GoCruise’s Ian Warren finds uploading personal videos of ship visits to YouTube his most useful sales tool. He explains why to Katherine Lawrey
From selling bin bags to selling dream holidays, Ian Warren’s life has changed significantly since starting his GoCruise franchise in 2009. He has also turned his hand to cruise blogging – so successfully that it has earned him invites to cruise launches as part of the press pack.
Perhaps the writing was on the wall when he first went to sea aged 16 with the merchant navy. But for 30 years he worked for a wholesaler, selling non-food disposables to supermarkets, limiting his cruise interaction to holiday time.
At first he worked part-time on his franchise business while maintaining his field sales role, but since summer 2010 he has focused on cruise full time.
“I will never earn the same money,” he admitted. “But now I’ve paid my mortgage and my daughter has grown up, it’s great to do something I love – and I have a lot more passion for cruises than I do bin liners!”
GoCruise has a network of 60+ franchisees with the backing of parent company Fred Olsen Travel. “I have a trading agreement with Fred Olsen but I can sell what is best for my customers, and we’re part of Advantage, which opens lots of doors,” he said.

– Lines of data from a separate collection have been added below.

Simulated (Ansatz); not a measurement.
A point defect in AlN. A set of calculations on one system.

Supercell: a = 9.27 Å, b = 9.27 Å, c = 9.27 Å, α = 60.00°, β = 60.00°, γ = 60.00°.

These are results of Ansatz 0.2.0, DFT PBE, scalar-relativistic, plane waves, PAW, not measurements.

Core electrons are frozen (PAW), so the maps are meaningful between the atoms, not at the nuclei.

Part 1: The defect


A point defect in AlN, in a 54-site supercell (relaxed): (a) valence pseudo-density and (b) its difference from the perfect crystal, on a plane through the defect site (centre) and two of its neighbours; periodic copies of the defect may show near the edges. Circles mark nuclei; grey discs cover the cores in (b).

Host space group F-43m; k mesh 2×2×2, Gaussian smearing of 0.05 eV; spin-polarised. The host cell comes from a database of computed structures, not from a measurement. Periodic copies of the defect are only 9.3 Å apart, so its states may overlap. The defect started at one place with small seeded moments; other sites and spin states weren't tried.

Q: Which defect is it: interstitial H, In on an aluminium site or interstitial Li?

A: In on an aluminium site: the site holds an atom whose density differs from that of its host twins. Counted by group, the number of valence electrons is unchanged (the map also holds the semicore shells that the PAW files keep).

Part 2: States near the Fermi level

Ian sources his own leads, and his digital output has a big part to play in that. He has three websites: a GoCruise affiliate website, a general cruise website and a Nile cruise website. These are research tools only; customers still call him to book.
Since the number of river cruise vessels operating on the Nile has dropped from 300 to fewer than 30, bookings have fallen away, but Ian keeps the website going. “I still get the odd enquiry and I do believe it will come back. I want to be right there when it does,” he said.
To show customers a personal view of ships, he makes his own videos and writes his own blogs.
“I upload the videos to YouTube and embed them on my own site to save on bandwidth. I use a camera that fits in my pocket for all my videos and photos. I don’t tend to speak, I just add music and subtitles if anything needs explaining.”
Ian’s foray into YouTube has been a roaring success. He’s passed 350,000 views, and he can track bookings back to videos.
“A booking came through for a 120-night world cruise on Cruise & Maritime’s Magellan. The customer found me because she did a Google search for videos of Magellan. I show the ships as they are, and customers like that.”
Even without professional training, cruise lines appreciate the halo effect of his efforts, he said. “I posted three videos about Royal Caribbean’s Anthem of the Seas, which totalled 75,000 views. As a result, I was invited to spend two nights on Harmony of the Seas as a blogger.”
Viewing figures for a 2015 video of MSC Orchestra suddenly spiked recently, and when Ian investigated why, he discovered most of the viewers were in Argentina, where the ship was currently home ported.
His blogs automatically post on Twitter, Facebook and LinkedIn. He sends out a weekly email with special offers and he has a habit of booking a stand at country shows to meet potential clients face-to-face.
“It says on my website I’m available 8am-8pm seven days a week. Even if I’m on holiday I will acknowledge emails. I want my customers to know they’re not being ignored and I will get back to them.”
It’s an integrated approach, combining the benefits of digital with old-fashioned service, and with bookings up at least 20% last year, Ian has hit on a winning strategy with his cruise agent/cruise blogger formula.